Short answers to the most common questions. For details, each answer links to the full coverage.

Sonarr, Radarr, and the other *arr apps monitor RSS feeds for new releases as they appear on your indexers. RSS does not re-search content that was already available before you set up your current indexers or changed your quality profile.

Each app has a "Search All Missing" button, but it fires every missing item at once. With a large backlog, that floods your indexers with hundreds of simultaneous requests and can get you rate-limited or banned. Per-item manual search works but is tedious at the scale of hundreds of entries.

Houndarr fills the gap by working through your wanted lists automatically in small, rate-limited batches. Common situations where it helps: adding a new indexer, changing quality profiles, recovering after downtime, or setting up a new server with a large existing library. If your current setup already grabs everything and handles upgrades automatically, you do not need Houndarr.

I have 500 monitored movies. Why did Houndarr only search 3?

Monitored does not mean wanted. Most of your library is already downloaded and meeting your quality cutoff, so those items never appear in a wanted list. Of the items that are wanted, cooldowns, post-release grace windows, and hourly caps filter out most of the rest.

See How Houndarr Works for the full funnel.

Why is Houndarr skipping so much?

Each skipped row logs a reason string that tells you why. A high skip count with zero errors is the engine pacing itself. Errors are the signal that something is wrong; skips are not. See Skip Reasons for what each reason string means.

Does Houndarr decide whether my file meets cutoff?

No. Your *arr instance maintains the Wanted -> Cutoff Unmet list based on your quality profiles. Houndarr reads that list and schedules searches for items on it. If something should be on the cutoff list but is not, check the quality profile in your instance directly.

Does Houndarr search my whole library?

It searches items from wanted/missing and wanted/cutoff, rotating through the list over time so every item gets evaluated even when the first pages are on cooldown. With upgrade search enabled, it also re-searches library items that already meet cutoff, rotating through your library with a separate offset. Everything else is untouched. See Search Order for the rotation mechanics.

Why is Houndarr searching so slowly?

The defaults ship with batch size 2, hourly cap 4, and a 14-day cooldown. With a large backlog, clearing it takes weeks. You can raise throughput gradually; see Increase Throughput.

What is upgrade search? How is it different from cutoff?

Cutoff search targets items your *arr instance flags as below your quality cutoff (they do not meet your minimum standard). Upgrade search targets items that already meet cutoff but might have better releases available based on quality profiles and custom format scoring.

Upgrade search reads the full library rather than the wanted/cutoff list, and the engine enforces hard caps: batch capped at 5, cooldown floored at 7 days (default 90), hourly cap capped at 5. Enable it only after missing and cutoff backlogs are stable. When an upgrade search triggers, your *arr instance evaluates the results against your quality profile and custom format scores; Houndarr does not influence that decision.

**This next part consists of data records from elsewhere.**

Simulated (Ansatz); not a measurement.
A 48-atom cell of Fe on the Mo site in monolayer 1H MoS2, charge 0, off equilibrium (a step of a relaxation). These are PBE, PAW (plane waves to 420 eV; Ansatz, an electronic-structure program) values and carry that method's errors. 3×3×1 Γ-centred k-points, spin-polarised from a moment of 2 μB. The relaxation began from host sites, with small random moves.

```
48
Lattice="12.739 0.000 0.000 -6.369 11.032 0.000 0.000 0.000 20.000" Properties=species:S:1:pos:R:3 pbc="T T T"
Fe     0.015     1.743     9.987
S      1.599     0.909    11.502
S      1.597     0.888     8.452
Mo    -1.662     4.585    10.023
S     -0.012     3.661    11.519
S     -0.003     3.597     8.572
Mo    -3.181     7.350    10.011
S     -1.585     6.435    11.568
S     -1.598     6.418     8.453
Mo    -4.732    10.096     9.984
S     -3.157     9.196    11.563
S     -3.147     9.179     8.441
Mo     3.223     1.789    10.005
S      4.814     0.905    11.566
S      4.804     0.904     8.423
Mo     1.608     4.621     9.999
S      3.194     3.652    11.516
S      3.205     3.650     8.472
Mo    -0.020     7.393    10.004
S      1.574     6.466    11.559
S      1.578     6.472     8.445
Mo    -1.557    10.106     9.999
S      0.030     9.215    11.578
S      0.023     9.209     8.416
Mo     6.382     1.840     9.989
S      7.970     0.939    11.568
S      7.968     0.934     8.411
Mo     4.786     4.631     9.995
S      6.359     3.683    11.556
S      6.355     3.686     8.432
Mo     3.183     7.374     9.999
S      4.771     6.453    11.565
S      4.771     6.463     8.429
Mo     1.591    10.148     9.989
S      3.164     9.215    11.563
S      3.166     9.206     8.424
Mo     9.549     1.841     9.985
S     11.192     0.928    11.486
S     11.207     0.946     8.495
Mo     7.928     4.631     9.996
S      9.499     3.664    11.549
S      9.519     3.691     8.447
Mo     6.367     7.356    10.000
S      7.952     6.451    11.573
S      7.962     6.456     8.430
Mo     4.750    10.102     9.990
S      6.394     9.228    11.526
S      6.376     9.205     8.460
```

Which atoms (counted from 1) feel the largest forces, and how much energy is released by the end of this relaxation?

Can Houndarr search for things that aren't in my *arr instance yet?

No. Houndarr only triggers searches within your *arr instances for items already tracked there. For request workflows, use Overseerr or Jellyseerr alongside your *arr stack.

I deleted files to free up space. Will Houndarr re-download them?

If the items are still monitored in your *arr instance, yes: they will appear in the wanted/missing list and Houndarr will eventually search for them. To prevent re-downloads, unmonitor the items in your *arr instance before or after deleting the files. Houndarr only acts on what your *arr instance reports as wanted.

Does Houndarr respect custom format scores?

Houndarr does not evaluate quality, custom formats, or release attributes. It only triggers search commands. Your *arr instance handles all quality evaluation, custom format scoring, and download decisions. When your quality profile and custom formats are set up, Houndarr's searches produce results that satisfy them. If you want help building, testing, and deploying quality profiles and custom formats across your stack, Profilarr is a community tool built for that.